July 26, 2014

Scrapbook Paper Globe and Bird Mobile

In the months leading up to my due date, I had my heart set on making a mobile for my daughter's nursery.  I knew I wanted to make it with scrapbook paper to get some patterns into the room, and incorporate twigs or branches in some way.  I perused Pinterest to get ideas, and really liked these globe mobiles that cropped up in my search.  I also thought that birds would be a great way to tie the mobile to the rest of the forest theme in the nursery, and if I suspended these from a great branch we'd be in business.  I started making the globes and had them set aside, ready to suspend from a perfect branch I nabbed in the nearby woods one day, and then baby girl's early arrival interrupted things for a while.  Once I resumed the mobile assembly, some of my globes were a bit wonky and more pumpkin-y than I'd intended, but in my new mindset to accept the imperfect, I let it go and in the end, I think it all worked out just fine.  :)


I basically followed the globe instructions from this site.  I made the birds up on my own.  Here are step-by-step pictures for both.

Supplies

  • Scrapbook paper (variety of sheets)
  • Brads (twice the number of globes you want, as each globe will use 2 brads)
  • Tape
  • String
  • Picture-hanging wire
  • Tree branch or bundle of twigs
  • Ceiling hook
Directions

The globes are really straightforward.  Cut 6-10 equal strips of scrapbook paper.  Hole punch each end.  Stack and run a brad through the hole at each end of the stack.  Fasten brad, then fan out scrapbook paper to form a globe.

I varied my scrapbook paper length and width.  This was one of my biggest globes, about 2/3 of a sheet of scrapbook paper cut into 1"-wide strips.  For others, I folded my scrapbook paper in half and made 1/2"-thin strips.  I think the variety is really important!

Hole punch each end.  My hole punch was weak sauce so I could only do a few strips at a time, then stacked them when all punched.
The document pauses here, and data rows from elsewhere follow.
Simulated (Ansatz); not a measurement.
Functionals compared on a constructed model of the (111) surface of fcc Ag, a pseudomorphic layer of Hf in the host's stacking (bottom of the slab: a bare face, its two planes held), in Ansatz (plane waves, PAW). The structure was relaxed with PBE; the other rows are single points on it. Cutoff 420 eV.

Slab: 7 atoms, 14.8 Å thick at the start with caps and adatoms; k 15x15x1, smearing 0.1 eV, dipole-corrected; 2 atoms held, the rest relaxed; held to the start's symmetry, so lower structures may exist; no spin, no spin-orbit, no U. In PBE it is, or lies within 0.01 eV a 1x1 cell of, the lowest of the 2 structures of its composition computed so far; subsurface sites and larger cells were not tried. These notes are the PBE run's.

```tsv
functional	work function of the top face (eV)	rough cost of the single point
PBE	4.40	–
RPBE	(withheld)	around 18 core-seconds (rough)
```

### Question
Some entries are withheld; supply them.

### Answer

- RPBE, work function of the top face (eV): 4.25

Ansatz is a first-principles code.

Put a brad through and fasten.  I was really happy to find these brads with the little jewels on them- perfect bit of sparkle to catch baby's attention amid all the patterns!

Now at this point, you can assemble your globe one of two ways.  

Way 1: Here, I fanned out the paper and then fastened, strip by strip, around the other brad.  After trying way 2 (below), I quickly abandoned this approach.  Still, I wanted to share.

Holding and slipping each strip over the brad.  Tedious.

Brad fastened.  The wrong way.  Gah!  Had to take it out and try to carefully slip it back through, sparkly-side-out.


Way 2:  Just put a brad through the punched holes at each end of the stack of paper strips.

Fan out strips to make a globe.  How easy is that!?

However you get to this stage where your globe is globe-y, you may end up with droopy deflated balloon-looking globes.  My secret is to tie a string from one brad to the other, shortening the gap between the top and bottom so you get a globe!


 The birds were fun to make, in my opinion.  They were also a nice way to make use of excess bits of paper.  :)

Start with two equal strips of paper, at least 1" wide.  Arrange with blank sides together.

Tape together at each end.  You actually want the papers nicely lined up- I just shifted them a bit here so you could see I was taping 2 pieces together.

Both ends taped together.

Next, insert a third piece in between your taped pieces- pattern facing up.  This piece will be the same width, but only about 3/4 the length of your other pieces.

Pinch the front of your bird, holding all 3 pieces of paper together.  Tape around the edges to hold at least an inch or so of paper in place where you were pinching.

Taped portion where I had pinched shown to the left.  My bird's beak!  Next, pinch the 3 pieces together at the other end.  Notice that you'll be curving the longer top and bottom pieces to make them meet the shorter middle piece.  This gets your bird shape started.

Tape small bit at opposite end to secure all pieces together.

This part is a little weird to explain.  Manipulate the excess paper so that your curve at the top is toward the front (left side) if your bird, making the head, and the bottom curve is toward the middle of the back, forming the bird's stomach.  Basically, this just means pinching the top 2 pieces of paper together at the middle.  Tape in place.

Side view when taped.

Next up- the wings.  Cut two hill shapes out of scrapbook paper the same width as the rest of your bird.

Arrange over center of bird's back and tape into place.

Fold down gently where wings extend past body.

Poke a small hole with a needle and thread with string to suspend from mobile branch.


When your globes and birds are complete, it's time to arrange on the branch!  For the globes, tie one end of string around top brad with a secure knot (or 2 or 5), then wrap other end of string around branch multiple times and knot in place.  Arrange at different heights.  Hang birds at random as well.

Wrap picture wire around one end of branch, extend to other end of branch and draw out a lot of excess.  Wrap other end of wire around other end of branch.  In the middle, twist wire and loop so it can go over ceiling hook.

Screw ceiling hook into ceiling.  Hang mobile!